The Secret About How I Hacked The Education System and What I learned: DAY 39


In this post I am going to share a secret with you. I am going to share how I hacked the education system and what I learned from it. And if you are currently a parent to a child in school or to a child that will be going to school I suggest reading the following carefully. The story that I am going to share with you is about how we as parents, even when we think and believe that what our children is learning in school is effective – actually have no clue what they are learning in fact. It is also a story about the imperative of vocabulary and natural learning ability as a keystone in effective education that is virtually non-existent in our current education system. I will start by sharing how I was introduced to words as a child.

See – my example, as a child going to school is not one of academic failures or learning difficulties. From when I was a baby, my grandmother had taken it upon herself to teach me words and show me the world. So she would walk with me in a stroller from the moment I was born and she would talk and talk and talk about the world and everything she saw. I obviously don’t remember any of this, but I learned how to talk early and it was easy for me to formulate words. I have been told that the very first word I spoke was: “Oops!” This came to be so because it was a word used by my father when he dropped something and if you are wondering why my first words wasn’t ‘mom’ or ‘dad’ it is because my parents deliberately taught me to not call them ‘mom’ and ‘dad’. I called them by their first names. Fast-forward to the school age, my mother would read for me every night and if she wasn’t able to read for me, she would put on a cassette tape with a story and I would listen to this before I fell asleep. Throughout the years my mother read many books for me and it wasn’t long until I started to read books for myself. I clearly remember that the reason why I decided to learn how to read, was because it irritated me that the adults that I lived with, wouldn’t read the subtitles to the American TV-shows we were watching anymore, and then I couldn’t understand what was going on. So – I decided to learn how to read and write. So as you can see, I was fortunate. In many ways I had a supportive environment to learn and grow and develop a vocabulary that many children do not have.

Now – fast forward ten years or so. I was now and avid reader and it was my childhood dream to become a writer. I had written a journal since I was around ten years old and I thoroughly enjoyed constructing sentences and making the words flow as well as playing with the rhythm of sound for example when writing poetry. Eventually I came of age where it was time to take exams. I wasn’t a particularly self-disciplined child and I preferred taking short-cuts wherever I could and I disliked the feeling I got when I did something new and I wasn’t good at it. So slowly but surely I developed a personality where I avoided things that I wasn’t immediately good at and otherwise I just tried to sail through whatever exam I was facing with the least amount of effort.

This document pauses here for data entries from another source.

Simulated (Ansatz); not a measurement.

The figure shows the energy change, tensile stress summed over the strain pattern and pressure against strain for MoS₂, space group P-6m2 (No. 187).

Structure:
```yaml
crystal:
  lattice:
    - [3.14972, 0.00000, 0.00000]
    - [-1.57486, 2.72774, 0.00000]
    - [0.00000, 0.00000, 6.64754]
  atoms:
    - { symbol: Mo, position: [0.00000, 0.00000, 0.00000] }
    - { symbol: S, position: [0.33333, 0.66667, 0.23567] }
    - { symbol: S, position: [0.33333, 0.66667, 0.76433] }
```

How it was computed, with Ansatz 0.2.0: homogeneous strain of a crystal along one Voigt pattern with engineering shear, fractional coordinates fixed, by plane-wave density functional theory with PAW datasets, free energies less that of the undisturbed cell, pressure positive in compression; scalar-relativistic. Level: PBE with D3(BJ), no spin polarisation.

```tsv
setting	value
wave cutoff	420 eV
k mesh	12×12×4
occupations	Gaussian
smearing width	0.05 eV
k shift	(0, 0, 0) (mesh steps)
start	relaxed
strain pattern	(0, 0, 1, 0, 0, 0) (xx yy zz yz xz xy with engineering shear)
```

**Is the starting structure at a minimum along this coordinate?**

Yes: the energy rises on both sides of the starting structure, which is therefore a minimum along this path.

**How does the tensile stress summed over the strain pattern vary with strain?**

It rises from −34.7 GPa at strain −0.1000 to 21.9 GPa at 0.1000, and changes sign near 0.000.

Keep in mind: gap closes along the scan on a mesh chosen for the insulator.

I quickly discovered that exams weren’t really about actually learning, knowing or understanding something. I realized that exams were a particular system with particular rules where all that mattered was that I had followed the teacher’s instructions and done what they had asked of me. All I had to do was to understand the system and then play the game. Because what I realized was that it was just a game, it was all for show. It had to be because no one ever cared about what I really knew or understood in fact. No one ever asked. So I developed this as a skill and within the cockiness of my teenage ego, I deliberately played around with doing minimal work and still get top grades. And I did get top grades. And so I understood that I could ‘hack’ the system by simply understanding how the exam or test was supposed to look like for me to get top grades. This was equally so for oral exams or written tests. Sometimes I did put more effort into it because it interested me and with other subjects such as math, I didn’t put any effort in at all and I failed my classes.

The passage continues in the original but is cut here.